As expected—and as SI reported back in July—the report commissioned by FIFA to investigate the bids for the next two men’s World Cups found no smoking guns that would cause Qatar (2022) or Russia (2018) to lose the hosting rights for those tournaments.
On Thursday, Hans-Joachim Eckert of Germany, the chair of the adjudicatory chamber of the FIFA ethics committee, released his shortened, 42-page summary of the full report that was written by Michael Garcia of the U.S., the chair of the investigatory chamber of the FIFA ethics committee.
Then, in a fascinating twist worthy of Orwell, Garcia—FIFA’s lead investigator—issued a statement saying FIFA was whitewashing his own report. “Today’s decision by the Chairman of the Adjudicatory Chamber contains numerous incomplete and erroneous representations of the facts and conclusions detailed in [my] report," Garcia said in the statement. "I intend to appeal this decision to the FIFA Appeal Committee.”

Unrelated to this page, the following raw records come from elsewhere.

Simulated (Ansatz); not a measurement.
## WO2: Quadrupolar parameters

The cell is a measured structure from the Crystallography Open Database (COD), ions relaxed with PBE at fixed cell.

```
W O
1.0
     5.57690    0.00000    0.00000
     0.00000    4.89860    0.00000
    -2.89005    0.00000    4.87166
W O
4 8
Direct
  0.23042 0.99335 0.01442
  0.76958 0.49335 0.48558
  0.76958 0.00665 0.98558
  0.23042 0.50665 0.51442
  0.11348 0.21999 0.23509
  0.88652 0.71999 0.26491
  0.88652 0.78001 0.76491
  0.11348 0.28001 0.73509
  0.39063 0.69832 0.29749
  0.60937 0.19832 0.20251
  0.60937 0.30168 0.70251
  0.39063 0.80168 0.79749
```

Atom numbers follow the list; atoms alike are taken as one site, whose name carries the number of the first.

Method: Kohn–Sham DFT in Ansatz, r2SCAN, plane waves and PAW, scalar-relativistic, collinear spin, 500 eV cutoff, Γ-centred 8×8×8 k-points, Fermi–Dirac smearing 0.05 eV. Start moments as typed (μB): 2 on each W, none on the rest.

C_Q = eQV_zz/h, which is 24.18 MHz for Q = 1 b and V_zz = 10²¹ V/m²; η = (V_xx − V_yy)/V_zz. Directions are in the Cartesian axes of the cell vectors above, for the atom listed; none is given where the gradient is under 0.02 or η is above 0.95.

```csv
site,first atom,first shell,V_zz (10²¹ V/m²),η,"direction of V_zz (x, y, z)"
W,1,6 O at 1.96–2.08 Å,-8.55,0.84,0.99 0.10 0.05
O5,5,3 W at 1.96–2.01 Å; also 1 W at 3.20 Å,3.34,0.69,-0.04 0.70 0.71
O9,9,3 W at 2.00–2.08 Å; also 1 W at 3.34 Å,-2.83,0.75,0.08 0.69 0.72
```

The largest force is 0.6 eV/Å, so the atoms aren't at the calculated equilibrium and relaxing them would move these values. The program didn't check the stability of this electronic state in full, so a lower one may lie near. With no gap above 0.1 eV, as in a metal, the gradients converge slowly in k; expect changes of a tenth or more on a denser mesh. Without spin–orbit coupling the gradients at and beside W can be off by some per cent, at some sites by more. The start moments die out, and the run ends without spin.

The main findings pertinent to the U.S. audience are:
• FIFA’s investigation into the bids for World Cups 2018 and ’22 is closed. Any issues deemed relatively minor with the Qatar and Russia bids were not found by Eckert to be enough to take hosting rights away from Qatar or Russia.
Eckert writes: “The potentially problematic facts and circumstances identified by the report regarding the Qatar 2022 bid were, all in all, not suited to compromise the integrity of the … bidding process as a whole.”
• The report concluded that payments to African soccer politicians and former CONCACAF president Jack Warner by Mohamed Bin Hammam, a Qatari who was on the FIFA executive committee in 2010, were connected to Bin Hammam’s campaign for FIFA president and not to Qatar’s World Cup bid. The report also raised questions about two consultants for Qatar ’22 but did not find their actions to be serious enough to put Qatar’s hosting in jeopardy.
• The Russia 2018 bid gave the “dog-ate-my-homework” excuse to Garcia's deputy Cornel Borbely, saying pertinent e-mails and documents had been on computers that were leased and returned to their owner. The owner told Borbely the computers had been destroyed. Russia was still cleared by Eckert.
• The U.S. bid for World Cup ’22 was dinged for some misdemeanors, including discrepancies in the documentation and contact reports submitted by the U.S. bid committee to FIFA and the testimonies of U.S. soccer officials. But if the U.S. had won the bid to host ’22, it would not have lost that right based on information in the report.
• If one bid might have been in danger of losing its hosting rights had it won, it was England. Eckert’s summary took England to task for several things it had done to curry favor with Warner, including finding a job in the United Kingdom for an associate of Warner and scheduling a friendly between England and Warner’s Trinidad and Tobago.
Despite all the information included in the published report Thursday, a source familiar with Garcia’s report told SI.com that Eckert’s summary failed to include or emphasize some important findings that did appear in Garcia’s full report. Some of those findings are:
• Eckert’s summary states: “[FIFA] president [Sepp] Blatter’s responsibility for the myriad issues that developed over the course of the bidding process merits consideration.”
But Blatter is criticized more strongly than that in the Garcia Report for his failures of leadership during the bid process for World Cups 2018 and ’22. (Blatter was not found to have committed any specific violations, however.)
• Further significant criticism was aimed in the full Garcia Report toward several individual members of the FIFA executive committee who took part in the vote for those World Cup hosts in 2010. Some of those members are still on the FIFA executive committee, and some of the criticism went toward ExCo members that are not the “usual suspects” like Jack Warner, Mohamed Bin Hammam and Ricardo Teixeira, who departed the executive committee in disgrace after the 2010 vote. However, in Eckert’s summary, only Warner and Bin Hammam (who are no longer involved in soccer) are mentioned by name.
As a body, the FIFA executive committee that voted in 2010 was found in the Garcia Report to have a culture of entitlement and an attitude that the FIFA rules did not apply to the executive committee. Moreover, the report found that members of the executive committee failed to act in the best interests of FIFA as an organization.